The dark reason Elvis would bring his guns on stage

Artists have their traditions, customs and habits. Some, like Broadway Direct, might even call them superstitions, though that seems a harsh way to talk about how you aren't supposed to mention the play Macbeth in a theater, whistle in a theater or have brown M&Ms in the M&M stash in Van Halen's dressing room in a theater. They might range from the quirky (that glockenspiel player in orchestra class who wore the same lucky underwear for concerts) to the guy who just doesn't feel quite secure in front of all those people unless he's packing heat. And that guy would have been Elvis.

By the 1970s, Elvis was fighting to stay relevant and marketable. His weight yo-yoed drastically, and he had an undeniable addiction to various prescription drugs to deal with pain, insomnia, exhaustion, and constipation. He was big enough that his entourage — and it was quite a group, frequently referred to as the Memphis Mafia — would go along with whatever he wanted, whether that was food binges or buying sprees. He probably purchased 100 Cadillacs in his time, some for himself, but many for others, says How Stuff Works; he liked to buy jewelry, which he wore himself — the bigger and flashier, the better — but also to give away to friends and associates.

He brought more than just charisma on stage

And he liked to buy guns. For Christmas 1970 alone he'd bought 32 of them as presents, says Smithsonian, and that was the year he presented a .45 Colt in a display case as a gift to President Richard Nixon. Graceland was the site of more than one gunshot; when Elvis saw something on TV that he didn't approve of (especially, for some reason, Robert Goulet, says The Truth About Guns) he wouldn't change the channel; he'd shoot the set. Elvis seemed to enjoy the variety of collecting — as Gun and Game relates, he had "everything from sub-noses to Thompson full-auto sub-machine guns to full-auto" M-16s.

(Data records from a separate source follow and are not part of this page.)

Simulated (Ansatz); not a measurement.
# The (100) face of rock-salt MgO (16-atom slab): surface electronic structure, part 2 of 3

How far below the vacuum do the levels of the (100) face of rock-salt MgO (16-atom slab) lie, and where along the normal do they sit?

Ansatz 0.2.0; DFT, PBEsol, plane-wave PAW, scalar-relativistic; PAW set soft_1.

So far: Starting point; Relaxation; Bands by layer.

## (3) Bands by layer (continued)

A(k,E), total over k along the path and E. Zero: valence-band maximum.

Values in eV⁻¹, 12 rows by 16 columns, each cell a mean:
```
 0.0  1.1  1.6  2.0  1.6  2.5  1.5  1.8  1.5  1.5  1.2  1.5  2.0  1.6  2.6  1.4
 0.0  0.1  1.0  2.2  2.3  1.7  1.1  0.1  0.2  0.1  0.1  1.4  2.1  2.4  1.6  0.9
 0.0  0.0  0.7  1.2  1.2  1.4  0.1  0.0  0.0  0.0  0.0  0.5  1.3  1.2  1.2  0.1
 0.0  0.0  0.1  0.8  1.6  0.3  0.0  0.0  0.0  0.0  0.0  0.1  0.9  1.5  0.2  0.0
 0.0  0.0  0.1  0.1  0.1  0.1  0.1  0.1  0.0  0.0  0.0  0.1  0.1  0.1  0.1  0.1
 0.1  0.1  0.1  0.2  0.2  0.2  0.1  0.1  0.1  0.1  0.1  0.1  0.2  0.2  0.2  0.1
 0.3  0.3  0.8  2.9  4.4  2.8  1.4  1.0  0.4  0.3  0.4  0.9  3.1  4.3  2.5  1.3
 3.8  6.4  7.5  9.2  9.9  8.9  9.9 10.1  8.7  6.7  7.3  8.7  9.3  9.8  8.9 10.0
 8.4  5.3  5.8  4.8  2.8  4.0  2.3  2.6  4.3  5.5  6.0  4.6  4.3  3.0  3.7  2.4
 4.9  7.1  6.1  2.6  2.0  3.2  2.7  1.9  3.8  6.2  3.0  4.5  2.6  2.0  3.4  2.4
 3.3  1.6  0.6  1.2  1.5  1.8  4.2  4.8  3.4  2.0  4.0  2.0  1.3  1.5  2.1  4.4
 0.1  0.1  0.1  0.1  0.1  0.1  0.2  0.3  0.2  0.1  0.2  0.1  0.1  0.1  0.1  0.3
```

Like many celebrities, Elvis had his share of threats, and as his mental condition deteriorated in the 1970s he began to be more and more paranoid. One way he dealt with that was with bodyguards, and another was by carrying as many as three handguns on him at all times, including onto the stage. Australia's Elvis Presley Fan Club tells the story of his rhythm guitarist's shock when a .22 derringer popped out of Elvis's boot during a concert appearance. Fortunately, it didn't go off and tear a hunka hunka burning flesh out of an audience member.